William & Mary pursues affirmative action in accordance with Federal law and applicable state laws. In recruitment and retention efforts, the College actively seeks to improve opportunities for minorities, women, veterans, and people with disabilities in an effort to maintain and grow our diverse campus community.
The U.S. Commission on Civil Rights defined affirmative action in October 1977 as "any measure, beyond simple termination of a discriminatory practice, adopted to correct or compensate for past or present discrimination or to prevent discrimination from recurring in the future." Affirmative action recognizes the need to take positive legal action to stop discrimination and ensure equal opportunity for minorities and women, who were denied such opportunities in the past. Affirmative action is a crucial tool to ensuring equal opportunity in employment and education.
The concept of affirmative action has existed since the Civil War, when Reconstruction efforts worked to establish equal opportunity for former slaves. The modern term was coined with President Kennedy’s 1961 Executive Order No. 10925, which required federal contractors to pledge non-discrimination and to "take affirmative action to ensure" equal opportunity. This order was later replaced by President Johnson’s Executive Order No. 11246, and the Department of Labor’s Office of Federal Contract Compliance Programs (OFCCP) was created to enforce the order’s ban on discrimination and affirmative action mandate.
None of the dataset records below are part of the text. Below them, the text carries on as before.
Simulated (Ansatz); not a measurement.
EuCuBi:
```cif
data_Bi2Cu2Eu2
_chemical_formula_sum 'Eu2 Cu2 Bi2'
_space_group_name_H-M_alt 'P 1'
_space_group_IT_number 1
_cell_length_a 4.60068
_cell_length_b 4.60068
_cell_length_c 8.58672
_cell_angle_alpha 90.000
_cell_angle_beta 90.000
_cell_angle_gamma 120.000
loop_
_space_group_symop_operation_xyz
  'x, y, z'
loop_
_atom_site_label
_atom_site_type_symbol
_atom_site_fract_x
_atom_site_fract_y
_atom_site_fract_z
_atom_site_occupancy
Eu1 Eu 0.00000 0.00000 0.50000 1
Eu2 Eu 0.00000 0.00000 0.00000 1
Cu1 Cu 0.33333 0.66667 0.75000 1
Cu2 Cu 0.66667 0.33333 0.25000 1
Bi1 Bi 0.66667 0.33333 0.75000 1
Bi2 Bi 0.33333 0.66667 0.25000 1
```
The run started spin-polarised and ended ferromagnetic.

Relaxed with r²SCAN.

The amended 1967 order prohibits federal contractors and subcontractors from discriminating on the basis of race, color, religion, sex, or national origin and requires them to take affirmative action to ensure equal opportunity for employment without regard to an individual’s race, color, religion, sex, national origin, disability or status as a Vietnam era or special disabled veteran. The order requires that federal contractors use numerical goals and timetables to increase their number of minority and women employees.
Under this system, the employer sets a goal that is based on the available qualified minority workers in the labor market and then must make a “good faith effort” to meet that goal within a timetable. Federal affirmative action requirements not only have increased job opportunities for minorities and women but also have encouraged federal contractors to train their managers and supervisors in identifying and rectifying discrimination and harassment in the workplace.
Much of the controversy surrounding affirmative action centers on the misconceived idea that affirmative action demands “quotas”—requirements that an employer hire a pre-set number or percentage of a specific group regardless of the existence of more qualified applicants in other groups. However, Executive Order No. 11246’s supporting regulations specifically prohibit the use of quotas, and failure to meet a numerical goal does not automatically result in sanctions for the employer.
Many colleges and universities have developed affirmative action admissions policies to provide for equal access to higher education for minorities and women. Data from the National Center on Education Statistics show that rates of minority enrollment in higher education have steadily increased over time. Nonetheless, some states, including Florida, California, Washington, Nebraska, and Michigan, have passed laws prohibiting affirmative action in higher education.